TL;DR

The UK’s Office for Budget Responsibility predicts AI could boost productivity growth by up to 0.8 percentage points within a decade, potentially transforming the country’s fiscal position. However, most benefits will arrive in the latter half of that period—beyond the current parliamentary term and too late to help Chancellor Rachel Reeves.

A Tantalising but Distant Promise

Artificial intelligence offers a tantalising vision for Britain’s sluggish economy, but the timing presents a political problem. According to the OBR, the technology could deliver a step-change in productivity growth that would transform the UK’s delicate fiscal position—yet most effects are likely to arrive in the second half of the coming decade.

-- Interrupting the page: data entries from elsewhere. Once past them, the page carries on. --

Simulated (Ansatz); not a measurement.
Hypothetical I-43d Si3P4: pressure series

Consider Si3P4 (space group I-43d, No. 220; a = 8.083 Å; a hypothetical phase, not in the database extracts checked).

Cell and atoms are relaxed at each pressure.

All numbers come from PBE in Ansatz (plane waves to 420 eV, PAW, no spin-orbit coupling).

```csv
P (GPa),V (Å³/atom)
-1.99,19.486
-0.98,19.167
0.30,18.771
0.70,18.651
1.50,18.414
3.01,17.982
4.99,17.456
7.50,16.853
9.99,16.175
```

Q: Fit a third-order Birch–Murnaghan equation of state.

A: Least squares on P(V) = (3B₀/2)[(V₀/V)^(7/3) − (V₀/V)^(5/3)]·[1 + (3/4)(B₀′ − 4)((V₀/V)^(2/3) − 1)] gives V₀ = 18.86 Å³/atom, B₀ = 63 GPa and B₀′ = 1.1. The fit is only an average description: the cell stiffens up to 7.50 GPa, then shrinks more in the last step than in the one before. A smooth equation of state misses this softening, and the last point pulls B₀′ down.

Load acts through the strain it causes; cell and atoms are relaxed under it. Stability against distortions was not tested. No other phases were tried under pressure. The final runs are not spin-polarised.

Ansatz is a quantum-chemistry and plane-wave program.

In the OBR’s current five-year forecast, AI provides only a modest 0.2 percentage-point boost to productivity growth. That’s too late to significantly alter the precarious fiscal situation facing Chancellor Rachel Reeves, whose parliamentary term runs until mid-2029.

Dan Hanson, chief UK economist at Bloomberg Economics, noted: “Unlocking faster productivity growth is the panacea for the UK’s fiscal challenge and AI could well be part of the solution.” However, he cautioned that the “boost would have to be dramatic to alleviate the longer-term pressures on the public finances.”

J-Curve Economics

The OBR examined multiple studies with wide-ranging views on AI’s economic impact. It concluded that AI is more likely to follow a J-curve pattern—benefits starting slowly before accelerating—rather than an S-curve where gains occur quickly then level out.

The watchdog estimates around 40% of jobs could be materially impacted by AI in the next decade, though most roles would be complemented rather than replaced. Finance and professional services face the highest exposure.

If productivity growth averaged 0.4 percentage points higher across the forecast period, it would generate £44bn in extra tax revenue and a healthy surplus by 2030/31. For context, Reeves recently raised taxes to achieve a fiscal buffer of just £22bn.

Looking Forward

Bank of England Governor Andrew Bailey has hailed AI as a potentially game-changing general purpose technology, comparable to the industrial revolution and computers. However, the BOE has yet to include significant AI impact in its forecasts.

Rate-setter Megan Greene suggested this may change: “We might judge differently the next time around because a lot has changed.” The big risk, according to analysts, is that AI adoption causes significant labour market disruption, limiting the overall economic boost—particularly if it follows the J-curve trajectory the OBR considers most likely.